First, printing money raises asset values (stocks and bonds, houses).[7]  That’s great, except that just under half of Americans own no stocks and bonds, and ownership of most stocks and bonds is highly concentrated.[8]  Although much played up by the left, economic inequality really has risen dramatically.  That threatens to de-legitimize capitalism in the eyes of ordinary citizens. 

Second, easy money and government bail-outs do more than curb the negative effects of a recession or depression.  They also curb the positive effects.  Governments step in rather than allowing “creative destruction” to re-allocate economic resources and rewards.  Inefficient, non-performing firms don’t get driven under.  These “zombie”[9] companies continue to tie down capital and labor that would be better directed to new firms that are more competitive, efficient, and innovative.[10]  The share of “zombies” among publically-traded companies has risen from about 2 percent in 2002 to 19 percent by 2019.  Pouring money into “zombie” firms doesn’t increase production or productivity by any significant amount.  Instead, “creative destruction” lies at the heart of functional capitalism.  So, let her rip. 

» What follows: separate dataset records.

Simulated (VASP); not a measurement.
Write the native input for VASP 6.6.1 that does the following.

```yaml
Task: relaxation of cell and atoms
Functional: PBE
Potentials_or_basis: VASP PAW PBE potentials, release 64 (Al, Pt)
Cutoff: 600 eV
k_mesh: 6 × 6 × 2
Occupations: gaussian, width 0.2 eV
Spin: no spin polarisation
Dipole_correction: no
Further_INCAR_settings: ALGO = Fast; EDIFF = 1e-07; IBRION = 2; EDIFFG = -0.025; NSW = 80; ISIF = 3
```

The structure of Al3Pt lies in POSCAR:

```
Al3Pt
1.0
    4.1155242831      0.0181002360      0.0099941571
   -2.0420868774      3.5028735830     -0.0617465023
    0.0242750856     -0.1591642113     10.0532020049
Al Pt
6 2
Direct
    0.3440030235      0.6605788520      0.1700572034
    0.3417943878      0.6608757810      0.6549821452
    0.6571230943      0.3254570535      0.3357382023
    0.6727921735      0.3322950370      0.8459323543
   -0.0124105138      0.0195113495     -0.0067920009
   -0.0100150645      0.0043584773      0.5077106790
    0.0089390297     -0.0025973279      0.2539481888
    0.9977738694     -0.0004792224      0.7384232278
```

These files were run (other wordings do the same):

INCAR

Third, easy money and bail-outs are a part (not the whole) of the forces that have created an economy dominated by big companies.  Big firms can borrow the money needed to get bigger still.  They can buy start-ups before they grow into real competitors; they can hoover-up talented workers; and they can hire the armies of lawyers needed to cope with the immense and complicated regulations generated by active governments.  Hug rewards flow toward a company that can achieve market dominance.  Stomping on ants may come to seem preferable to thinking about uncomfortable innovations. 

In essence, capitalism is being smothered by the efforts to shield people from risk and adversity.[11]  In theory, it is not necessary to throw out the original Keynesian baby with the bathwater to solve this problem.  Governments must still save the economy in cases of serious down-turns.  The problems lie, first, in what it does after a crisis and, second, what it does when times are good.  The schoolroom solution is that governments should exercise some self-discipline.  After a crisis they should reel back in the debt they issued to revive the economy.  When times are good, they should refrain from trying to make them even better by printing more money. 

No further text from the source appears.